Re: [PATCH] fhandle: fix UAF due to unlocked ->mnt_ns read in may_decode_fh()

From: Al Viro

Date: Wed Jun 03 2026 - 14:42:33 EST


On Wed, Jun 03, 2026 at 08:23:44PM +0200, Jann Horn wrote:
> On Wed, Jun 3, 2026 at 8:15 PM Al Viro <viro@xxxxxxxxxxxxxxxxxx> wrote:
> > On Wed, Jun 03, 2026 at 07:38:06PM +0200, Jann Horn wrote:
> > > Fix it by taking rcu_read_lock() around the mount::mnt_ns access, like
> > > in __prepend_path().
> >
> > > + /*
> > > + * Containing namespace.
> > > + * Normally protected by namespace_sem, but there are also lockless
> > > + * readers (which must use RCU to guard against the namespace being
> > > + * freed).
> > > + */
> > > + struct mnt_namespace *mnt_ns;
> >
> > Umm... It's somewhat subtle - at the very least you need to explain why
> > there will be an RCU delay between umount_tree() clearing that and
> > having the sucker freed.
>
> I guess I could write something like this instead, to make it clear
> that this basically follows normal RCU rules, except that this code
> isn't actually using RCU markings and accessors?
>
> "This is like an __rcu pointer which is protected by RCU and
> namespace_sem; however, because most accesses happen under
> namespace_sem, it is not marked as __rcu, and RCU access is done with
> READ_ONCE()."
>
> Or we could put __rcu on this pointer, and annotate all the locked
> accesses with rcu_dereference_protected(...,
> lockdep_is_held(&namespace_lock)), but I guess you'd probably prefer
> to not do that?

Not the point... What I'm talking about is the reason why RCU access
to ->mnt_ns is valid in the first place - prompt freeing of namespace
instances *is* possible; we do have a guaranteed RCU delay between
zeroing ->mnt_ns and having the instance it pointed to freed, but it's
not instantly obvious where to look for it.

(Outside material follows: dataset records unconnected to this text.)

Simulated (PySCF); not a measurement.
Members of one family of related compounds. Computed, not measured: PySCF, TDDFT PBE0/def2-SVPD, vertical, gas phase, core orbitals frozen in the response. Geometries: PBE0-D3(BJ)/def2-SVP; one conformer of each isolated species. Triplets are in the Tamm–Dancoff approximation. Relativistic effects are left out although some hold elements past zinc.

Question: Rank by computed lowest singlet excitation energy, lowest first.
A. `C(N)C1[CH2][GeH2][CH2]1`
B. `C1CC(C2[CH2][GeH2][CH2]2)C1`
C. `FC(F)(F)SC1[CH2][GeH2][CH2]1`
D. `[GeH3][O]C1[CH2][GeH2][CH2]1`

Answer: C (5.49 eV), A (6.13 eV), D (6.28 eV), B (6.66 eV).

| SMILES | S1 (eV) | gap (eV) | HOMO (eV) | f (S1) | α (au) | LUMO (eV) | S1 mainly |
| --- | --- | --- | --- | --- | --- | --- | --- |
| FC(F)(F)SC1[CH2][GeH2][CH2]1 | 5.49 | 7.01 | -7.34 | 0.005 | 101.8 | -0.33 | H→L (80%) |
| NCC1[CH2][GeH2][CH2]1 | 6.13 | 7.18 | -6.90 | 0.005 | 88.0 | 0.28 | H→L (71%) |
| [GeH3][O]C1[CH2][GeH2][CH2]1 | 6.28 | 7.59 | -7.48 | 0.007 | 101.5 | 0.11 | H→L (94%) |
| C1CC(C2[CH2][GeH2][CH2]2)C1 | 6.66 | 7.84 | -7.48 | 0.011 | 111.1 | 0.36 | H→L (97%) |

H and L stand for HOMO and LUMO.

Basically, the store that cleared ->mnt_ns has been done in namespace_sem
scope and that scope is either no later than the scope in put_mnt_ns()
that has dropped the active refcount of ns to zero. At the beginning
of that scope in put_mnt_ns() we are guaranteed to have the passive
refcount positive. Dropping the passive reference happens after an
rcu delay started in later in the same namespace_sem scope and namespace
is not freed until the passive refcount reaches zero.